Axion–scalar motion in string compactifications tests a dynamical Distance Conjecture and finds some asymptotic cosmic acceleration
This paper studies how a pair of fields from string theory — a geometric modulus s and its axion partner a — move in time and what that motion says about a proposed extension of the Swampland Distance Conjecture. The Distance Conjecture says that when fields travel infinitely far in field space, a tower of new states becomes exponentially light and the low-energy description breaks down. The authors test a dynamical version of that idea, which measures distance along the actual time-dependent path the fields take, not just the shortest path in field space.
The team analyzes axion–scalar systems that arise in type IIB and F‑theory flux compactifications. They include the axion explicitly as the imaginary part of a complex field Φ = s + i a and write the field equations that couple s and a to cosmological expansion. They then study asymptotic limits where the complex-structure modulus approaches a boundary of moduli space. For the infinite-distance limits they review a known classification of late-time solutions. In those cases the dynamical version of the Distance Conjecture is respected once all relevant effects are included.

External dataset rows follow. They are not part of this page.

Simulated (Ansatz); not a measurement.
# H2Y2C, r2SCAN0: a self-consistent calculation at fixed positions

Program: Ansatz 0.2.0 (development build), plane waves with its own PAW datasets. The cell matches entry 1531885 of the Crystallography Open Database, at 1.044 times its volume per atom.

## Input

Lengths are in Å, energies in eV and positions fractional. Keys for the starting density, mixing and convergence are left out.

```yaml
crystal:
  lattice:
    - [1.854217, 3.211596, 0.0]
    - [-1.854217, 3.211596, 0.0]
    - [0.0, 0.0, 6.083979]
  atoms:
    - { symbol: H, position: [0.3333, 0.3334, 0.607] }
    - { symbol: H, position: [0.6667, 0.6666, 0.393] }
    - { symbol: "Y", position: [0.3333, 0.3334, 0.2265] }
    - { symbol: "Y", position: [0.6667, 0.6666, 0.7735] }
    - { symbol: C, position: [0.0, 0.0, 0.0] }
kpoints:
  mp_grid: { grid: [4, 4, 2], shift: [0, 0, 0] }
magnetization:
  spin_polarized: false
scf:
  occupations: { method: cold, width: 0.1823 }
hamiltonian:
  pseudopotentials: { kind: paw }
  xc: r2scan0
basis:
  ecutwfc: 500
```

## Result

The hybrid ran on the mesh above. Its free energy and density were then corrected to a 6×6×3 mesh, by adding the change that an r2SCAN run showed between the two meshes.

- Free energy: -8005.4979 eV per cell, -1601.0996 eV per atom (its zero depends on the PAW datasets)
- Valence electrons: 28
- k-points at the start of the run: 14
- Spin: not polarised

They also study finite-distance limits. For the class of models they consider, the expectation that trajectories approaching a finite-distance singularity should have finite dynamical length turns out to fail. In other words, fields can run toward the boundary without accumulating only a finite dynamical distance. Unexpectedly, some of the new asymptotic solutions they find show accelerated expansion as the fields approach the boundary of moduli space.
The analysis makes use of concrete formulas that appear in these compactifications. When the leading Kähler potential is K = −2 C log(Φ+Φ̄) one gets a field-space metric proportional to C/s^2, and this metric controls the kinetic terms and the dynamical distance. The authors list explicit examples from F‑theory labelled by different limit types (for example I0,1; I1,1; II0,0; III0,0; V1,1). In the infinite-distance cases the metric has the 1/s^2 form and the scalar potentials depend on flux parameters g_i and on the axion a. For the finite-distance cases the leading coefficient C vanishes and exponential corrections become important.